2
votes

I have two dataframes:

> df1:
  a b
1 1 2
2 2 3
3 2 4
4 3 4
5 4 4
> df2:
  a b
1 1 1
2 1 2
3 2 3
4 3 4
5 5 5

Then merge df1 and df2 to get df3, please notice merge by=c("a","b")

df3<-merge(df1,df2)
> df3
  a b
1 1 2
2 2 3
3 3 4

I would like to get the index of rows in df1 which are selected, and add a column call "label" in df1.

   > df1:
      a b label    
    1 1 2  TRUE
    2 2 3  TRUE
    3 2 4 FALSE
    4 3 4  TRUE
    5 4 4 FALSE

I tried this:

df1$label<-apply(df1,1,function (x) ifelse(nrow(merge(x,df3))>0,TRUE,FALSE))

got the wrong result and it's very slow since my df1 is very large. Is there any easy way? like is.element in vectors? Thank you.

3

3 Answers

1
votes

Merge on a and b by doing the equivalent of a LEFT OUTER JOIN in SQL, and then assign non-matching rows the value FALSE:

df1 <- data.frame(a=c(1,2,2,3,4), b=c(2,3,4,4,4))
df2 <- data.frame(a=c(1,1,3,5), b=c(1,2,4,5))
df2$label <- TRUE                                  # df1 matches to df2 is TRUE
df3 <- merge(df1, df2, by=c("a", "b"), all.x=TRUE) # merge on a AND b 
df3$label[is.na(df3$label)] <- FALSE               # non-match is FALSE

Output:

> df3
  a b label
1 1 2  TRUE
2 2 3  TRUE
3 2 4 FALSE
4 3 4  TRUE
5 4 4 FALSE
1
votes

Here's another way using data.table:

require(data.table)
setkey(setDT(df1), a)                     ## (1)
idx = df1[df2, which=TRUE, nomatch=0L]    ## (2)
df1[, label := FALSE][idx, label := TRUE] ## (3)
df1
#    a b label
# 1: 1 2  TRUE
# 2: 2 3 FALSE
# 3: 3 4  TRUE
# 4: 4 5 FALSE
  1. setDT converts data.frame to data.table by reference. And on the data.table, we setkey on column a - which basically reorders the data.table df1 by column a and marks that column as sorted. This is a prerequisite for join done in step 2.

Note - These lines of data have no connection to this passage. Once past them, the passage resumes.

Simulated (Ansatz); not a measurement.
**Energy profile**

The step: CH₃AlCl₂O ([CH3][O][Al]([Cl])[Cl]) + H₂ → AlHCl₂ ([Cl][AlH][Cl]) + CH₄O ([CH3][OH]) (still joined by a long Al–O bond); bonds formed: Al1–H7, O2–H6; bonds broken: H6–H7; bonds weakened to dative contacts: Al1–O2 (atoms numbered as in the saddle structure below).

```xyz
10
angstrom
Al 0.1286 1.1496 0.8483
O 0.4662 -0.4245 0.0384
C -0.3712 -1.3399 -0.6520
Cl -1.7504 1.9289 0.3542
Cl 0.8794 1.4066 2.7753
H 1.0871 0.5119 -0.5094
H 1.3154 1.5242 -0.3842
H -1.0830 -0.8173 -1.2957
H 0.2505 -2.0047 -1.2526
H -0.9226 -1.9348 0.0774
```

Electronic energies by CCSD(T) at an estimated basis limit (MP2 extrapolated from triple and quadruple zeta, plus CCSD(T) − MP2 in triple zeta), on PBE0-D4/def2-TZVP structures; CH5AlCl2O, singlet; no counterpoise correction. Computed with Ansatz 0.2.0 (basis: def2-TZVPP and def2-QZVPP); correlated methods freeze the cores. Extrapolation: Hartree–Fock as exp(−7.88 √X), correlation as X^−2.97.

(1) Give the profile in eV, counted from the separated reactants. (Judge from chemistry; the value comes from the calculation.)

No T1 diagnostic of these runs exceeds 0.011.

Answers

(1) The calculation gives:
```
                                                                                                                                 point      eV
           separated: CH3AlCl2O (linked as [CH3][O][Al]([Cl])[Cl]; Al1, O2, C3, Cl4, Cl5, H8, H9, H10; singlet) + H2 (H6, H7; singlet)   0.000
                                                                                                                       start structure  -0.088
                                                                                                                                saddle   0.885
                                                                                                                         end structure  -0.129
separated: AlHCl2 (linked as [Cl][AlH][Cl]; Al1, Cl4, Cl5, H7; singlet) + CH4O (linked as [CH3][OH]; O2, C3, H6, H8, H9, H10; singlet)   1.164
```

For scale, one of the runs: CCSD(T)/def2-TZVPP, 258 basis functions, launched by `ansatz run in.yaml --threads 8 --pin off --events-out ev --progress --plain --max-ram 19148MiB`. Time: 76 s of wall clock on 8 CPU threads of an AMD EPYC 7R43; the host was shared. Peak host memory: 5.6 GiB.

  2. We perform a join of the form x[i] where x=df1 and i=df2. x has to be a keyed data.table and i can be a list, data.frame or data.table. The join is performed on the key column a. For each row of column a of df2, we find the matching rows, and return them by using the argument which=TRUE, and if there is a no match, we return a "0" for that row using nomatch=0L.

    At this step, we get idx = 1, 3, 0. Because, "1" and "3" matches the first and third rows, and "5" has no match.

  3. We set the entire label column to FALSE and update only those rows of idx to TRUE (those are the matching rows). This is done by reference once again (for speed and memory efficiency) using the := operator.

Have a look at the HTML vignettes to learn more.

0
votes

If the dataset if big, you can also try data.table

 library(data.table)
 setkey(setDT(df2),a)[df1][,c('label','b') := 
                       list(!is.na(b), i.b)][,i.b:= NULL][]
 #    a b label
 #1: 1 2  TRUE
 #2: 2 3 FALSE
 #3: 3 4  TRUE
 #4: 4 5 FALSE